Which sort algorithm works best on mostly sorted data?
Based on the highly scientific method of watching animated gifs I would say Insertion and Bubble sorts are good candidates.
Keep away from QuickSort - its very inefficient for pre-sorted data. Insertion sort handles almost sorted data well by moving as few values as possible.
Insertion sort is best case O(n) on sorted input. And it is very close on mostly sorted input (better than quick sort).
Insertion sort with the following behavior:
- For each element
k
in slots1..n
, first check whetherel[k] >= el[k-1]
. If so, go to next element. (Obviously skip the first element.) - If not, use binary-search in elements
1..k-1
to determine the insertion location, then scoot the elements over. (You might do this only ifk>T
whereT
is some threshold value; with smallk
this is overkill.)
This method makes the least number of comparisons.
ponder Try Heap. I believe it's the most consistent of the O(n lg n) sorts.
As everyone else said, be careful of naive Quicksort - that can have O(N^2) performance on sorted or nearly sorted data. Nevertheless, with an appropriate algorithm for choice of pivot (either random or median-of-three - see Choosing a Pivot for Quicksort), Quicksort will still work sanely.
In general, the difficulty with choosing algorithms such as insert sort is in deciding when the data is sufficiently out of order that Quicksort really would be quicker.

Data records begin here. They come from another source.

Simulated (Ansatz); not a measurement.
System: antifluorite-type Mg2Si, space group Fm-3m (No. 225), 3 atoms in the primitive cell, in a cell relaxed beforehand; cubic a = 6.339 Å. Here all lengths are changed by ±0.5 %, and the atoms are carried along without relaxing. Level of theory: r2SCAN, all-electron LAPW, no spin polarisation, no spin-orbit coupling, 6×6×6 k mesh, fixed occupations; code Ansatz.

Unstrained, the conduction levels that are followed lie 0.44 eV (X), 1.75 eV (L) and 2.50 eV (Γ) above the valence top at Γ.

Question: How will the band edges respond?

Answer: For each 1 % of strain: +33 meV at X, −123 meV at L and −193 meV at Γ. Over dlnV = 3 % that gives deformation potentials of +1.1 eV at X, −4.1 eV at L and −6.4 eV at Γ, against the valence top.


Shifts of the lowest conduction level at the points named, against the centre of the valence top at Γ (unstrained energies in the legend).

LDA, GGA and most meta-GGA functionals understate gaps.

Try introspective sort. http://en.wikipedia.org/wiki/Introsort
It's quicksort based, but it avoids the worst case behaviour that quicksort has for nearly sorted lists.
The trick is that this sort-algorithm detects the cases where quicksort goes into worst-case mode and switches to heap or merge sort. Nearly sorted partitions are detected by some non naiive partition method and small partitions are handled using insertion sort.
You get the best of all major sorting algorithms for the cost of a more code and complexity. And you can be sure you'll never run into worst case behaviour no matter how your data looks like.
If you're a C++ programmer check your std::sort algorithm. It may already use introspective sort internally.
I'm not going to pretend to have all the answers here, because I think getting at the actual answers may require coding up the algorithms and profiling them against representative data samples. But I've been thinking about this question all evening, and here's what's occurred to me so far, and some guesses about what works best where.
Let N be the number of items total, M be the number out-of-order.
Bubble sort will have to make something like 2*M+1 passes through all N items. If M is very small (0, 1, 2?), I think this will be very hard to beat.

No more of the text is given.